How can I use the 200-day MA to become a profitable trader?
Asked by
John Riddle time-icon1 week ago
1 Answer Answer Question

Tom Blackstone
Answered time-icon1 week ago

The 200-period moving average (MA) is a long-term indicator used to determine whether an instrument is in a bear or bull trend. The 200-day MA is especially useful to long-term traders who want to hold on to their positions for weeks and months, but short-term traders also find the indicator helpful.

Here is a look at a few ways in which both long-term and short-term traders can use the 200-day MA to become more profitable.


Generating long-term buy and sell signals

The 200-day moving average typically generates a long-term buy signal when price crosses above it, and it generates a long-term sell signal when price crosses below it. The chart below shows an example of a buy signal generated by the 200-day moving average.

Chart 1: Buy signal generated by the 200-day MA

This example shows a buy signal that was generated by the 200-day MA on the EUR/GBP daily chart. However, there are other subtle lessons that we can learn from the chart. For example, it is clear that we would have given up a significant portion of our profit in September when the price fell.

The rule for trading based on any moving average line is that you only close trades when price crosses the MA line in the opposite direction. Most traders do not like giving up their profits, which is why the 200-day MA is typically used by long-term traders who do not mind giving up huge chunks of their profits as they anticipate more profits in future.

In the above scenario, many traders would have exited the trade as price started falling to secure their existing profits instead of watching as they lost two-thirds of their profits.


Focus mostly on trending markets

Another important aspect of trading based on the 200-day MA is to focus on trading assets that are trending as opposed to assets that are whipsawing, alternating between rallies and declines.

It is best to use other methods of technical analysis in markets that are not trending because you are likely to be more profitable compared to using the 200-day MA in such scenarios.

Chart 2: The 200-day MA in a trending market

The chart above shows the advantage of using the 200-day MA in a trending asset, which is the USD/CNY daily chart in this case.

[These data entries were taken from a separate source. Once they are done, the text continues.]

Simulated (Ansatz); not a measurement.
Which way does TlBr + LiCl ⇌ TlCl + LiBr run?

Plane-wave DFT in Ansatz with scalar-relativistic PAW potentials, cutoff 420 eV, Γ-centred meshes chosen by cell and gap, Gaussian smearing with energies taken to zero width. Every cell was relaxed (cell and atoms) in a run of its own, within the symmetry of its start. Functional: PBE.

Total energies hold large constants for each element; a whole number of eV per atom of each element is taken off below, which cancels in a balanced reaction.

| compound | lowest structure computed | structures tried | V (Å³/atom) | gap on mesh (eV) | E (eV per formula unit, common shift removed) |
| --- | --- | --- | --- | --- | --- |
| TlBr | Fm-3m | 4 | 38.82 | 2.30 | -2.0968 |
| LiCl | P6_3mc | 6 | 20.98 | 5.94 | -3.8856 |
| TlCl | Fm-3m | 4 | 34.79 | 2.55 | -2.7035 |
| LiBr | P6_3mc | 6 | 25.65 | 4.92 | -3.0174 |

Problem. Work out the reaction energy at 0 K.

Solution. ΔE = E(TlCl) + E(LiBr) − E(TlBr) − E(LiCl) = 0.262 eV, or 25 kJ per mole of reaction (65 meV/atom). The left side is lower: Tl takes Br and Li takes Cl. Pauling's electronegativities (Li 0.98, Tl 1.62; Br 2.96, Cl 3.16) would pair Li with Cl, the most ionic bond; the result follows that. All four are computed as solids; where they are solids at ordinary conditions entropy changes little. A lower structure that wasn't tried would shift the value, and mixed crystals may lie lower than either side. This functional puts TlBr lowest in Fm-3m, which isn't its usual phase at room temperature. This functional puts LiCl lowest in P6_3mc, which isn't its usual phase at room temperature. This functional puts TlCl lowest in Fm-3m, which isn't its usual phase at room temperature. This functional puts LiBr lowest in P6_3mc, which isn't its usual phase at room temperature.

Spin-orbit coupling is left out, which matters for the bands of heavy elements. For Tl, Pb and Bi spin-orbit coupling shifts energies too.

You can see that the sell signals lead to a major decline and that traders do not have to give up a lot of their profits during pullbacks compared to the first chart. Most traders would have held their trades for the entire period that price was below the 200-day MA and would have closed their positions when price crossed above the MA line without giving up much of their profits.


How to enter trades midway through a trend

Another important aspect of trading the 200-day MA is choosing a trade entry point once the price has either crossed above or below the MA line and a new trend has begun. There are several ways to find high-probability trade entry positions in such cases, but the underlying principle is to focus on corrective structures and key levels.

Chart 3: Optional trade entry points using the 200-day MA

The Apple Inc. (AAPL) chart above shows three different key areas where traders had a chance to get into long trades on Apple stock after the price was already above the 200-day MA.

The first two entry points are at a support/resistance level, which is a key level, but it did not provide the best entry setup in this case as price fell shortly afterwards.

The second set of entry points provided the best risk-reward opportunities because they were pullbacks to the 200-day MA, which were followed by a strong continuation of the existing bullish trend.

The third trade setup occurred on a corrective structure where price pulled back in the form of a bearish trend, creating one last opportunity for traders to enter into a long trend and benefit from the final leg of the bullish trend.


The bottom line

The 200-period moving average is a dynamic indicator whose primary function is to define a bullish or bearish trend depending on whether the price is above or below this long-term indicator. There are specific conditions where the 200-day MA works perfectly, and there are situations where it does not work as well. You may find other opportunities to enter into trades based on the 200-day MA if you missed the initial signal, as shown above.